Question: Let $f$ be analytic in $\mathbb{D}$. Show that for $|f(z)|\leq1$ and $|z|<1$, we get $$\frac{|f'(z)|}{1-|f(z)|^2}\leq\frac{1}{1-|z|^2}$$
This is one of the two inequalities in the Schwarz–Pick Lemma. Every proof that I am seeing of this lemma is using the other inequality from the Schwarz–Pick Lemma. That is, given the same assumptions with $z_1, z_2\in\mathbb{D}$, we have $$\left|\frac{f(z_1)-f(z_2)}{1-\overline{f(z_1)}f(z_2)}\right|\leq\left|\frac{z_1-z_2}{1-\overline{z_1}z_2}\right|$$
I was hoping to find a proof that was not reliant on this inequality, but rather stood alone (again, just trying to prove the inequality with the derivative part in it).

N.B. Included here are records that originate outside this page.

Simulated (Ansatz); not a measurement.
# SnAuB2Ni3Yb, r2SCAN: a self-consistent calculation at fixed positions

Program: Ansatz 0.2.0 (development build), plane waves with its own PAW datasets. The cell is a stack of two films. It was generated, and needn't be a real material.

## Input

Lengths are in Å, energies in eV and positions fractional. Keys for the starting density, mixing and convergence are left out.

Any help is appreciated! Thank you.
Precise Statement of Schwarz-Pick Lemma I am referencing: Let $f:\mathbb{D}\rightarrow\mathbb{D}$ be analytic. Then, for all $z,z_1,z_2\in\mathbb{D}$, we have $$\left|\frac{f(z_1)-f(z_2)}{1-\overline{f(z_1)}f(z_2)}\right|\leq\left|\frac{z_1-z_2}{1-\overline{z_1}z_2}\right|$$ and $$\frac{|f'(z)|}{1-|f(z)|^2}\leq\frac{1}{1-|z|^2}$$
Best Answer
Schwarz-Pick: If $f$ is holomorphic on the unit disc with $|f(z)| \leq 1$ for all $z \in D(0,1)$, then $\frac{|f'(z)|}{1-|f(z)|^2}\leq\frac{1}{1-|z|^2}$. This can be ascertain as follows:
Fix $c \in D(0,1)$ and set $\phi_{c}(z) = \frac{z - c}{1 - \overline{c}z}$. Show that $\phi_{c}$ is a bijection from $D(0,1)$ to itself and the inverse is given by $\phi_{-c}$. Now, define $g(z) = \phi_{f(z)} \circ f \circ \phi_{-z}$. Show that $g(z)$ satisfies the assumption of the Schwarz Lemma. The desired inequality drops out from the inequality $g'(0) \leq 1$ (arising from the Schwarz Lemma).